Romance has never been actress Chloe Daschle’s forte—in life or on screen. But everyone knows who to call for a convincing death scene . . . and it might be killing her career.
When Chloe is given a peek at the script for an epic love story, she decides to take her destiny into her own hands and request an audition for the lead female role, Esther Kingsley. The compelling tale, inspired by family lore and a one-page letter from the colonial ancestor of scriptwriter Jesse Gates, just might break her out of this career-crippling rut. Jesse would rather write about romance than live through it after his past relationship ended in disaster. But once on-set together, the chemistry between Jesse and his leading lady is hard to deny.
Centuries earlier, in the heart of the Revolutionary War, Hamilton Lightfoot and Esther Longfellow wrote their saga off the silver screen. Esther’s Loyalist father opposes any relationship with Hamilton, but Esther must face her beloved father’s disapproval and the dangers of war in order to convince Hamilton of their future together. Hamilton has loved Esther for years, and on the eve of battle pens the love letter she’s always wanted—something straight from the heart.
It’s been a while since I’ve read a Rachel Hauck novel, and I was excited to read her latest (as I’ve heard good things about it from other lovers of contemporary romance). If you’ve read Rachel Hauck novels before, this one won’t disappoint — likeable, understandable characters (even if they are both beautiful actors who we probably can’t relate to). This story includes a second love story, however — glances back at the lives of Hamilton and Esther, Jesse Grant’s inspiration.
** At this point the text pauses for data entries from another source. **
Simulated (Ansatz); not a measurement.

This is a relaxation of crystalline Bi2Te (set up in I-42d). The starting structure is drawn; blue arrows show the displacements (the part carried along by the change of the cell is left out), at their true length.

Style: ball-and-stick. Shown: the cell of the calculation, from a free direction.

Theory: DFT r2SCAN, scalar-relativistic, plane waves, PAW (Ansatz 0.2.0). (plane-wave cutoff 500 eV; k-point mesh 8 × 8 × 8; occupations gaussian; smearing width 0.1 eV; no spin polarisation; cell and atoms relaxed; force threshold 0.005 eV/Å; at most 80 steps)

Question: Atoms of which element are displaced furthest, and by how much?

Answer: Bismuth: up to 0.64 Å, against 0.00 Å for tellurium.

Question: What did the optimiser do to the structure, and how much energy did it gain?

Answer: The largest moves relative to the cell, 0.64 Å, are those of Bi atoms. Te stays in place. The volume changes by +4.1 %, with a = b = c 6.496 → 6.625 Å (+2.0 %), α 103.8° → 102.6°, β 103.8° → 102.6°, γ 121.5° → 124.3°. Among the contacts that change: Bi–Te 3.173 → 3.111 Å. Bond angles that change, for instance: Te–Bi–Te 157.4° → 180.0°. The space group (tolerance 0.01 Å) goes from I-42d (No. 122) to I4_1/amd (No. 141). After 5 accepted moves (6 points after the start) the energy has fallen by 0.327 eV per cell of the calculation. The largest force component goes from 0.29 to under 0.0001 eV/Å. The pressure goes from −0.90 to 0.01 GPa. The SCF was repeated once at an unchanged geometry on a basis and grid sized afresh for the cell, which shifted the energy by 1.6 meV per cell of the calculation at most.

While the story is fun, I wasn’t a fan of bouncing between Jesse and Chloe’s story and Hamilton and Esther’s story. I don’t know why — I read both contemporary and historical romance novels — but for some reason this particular format didn’t work for me. Maybe it’s because I’m not generally a fan of flashbacks; even though these weren’t technically flashbacks, they kind of felt like it.
Overall, though, it was a fun story. I didn’t feel like the faith element was obnoxious, and I enjoyed the non-traditional way Jesse and Chloe develop their relationship. A fun, easy read.
*I received a free copy of this book. The opinions are my own.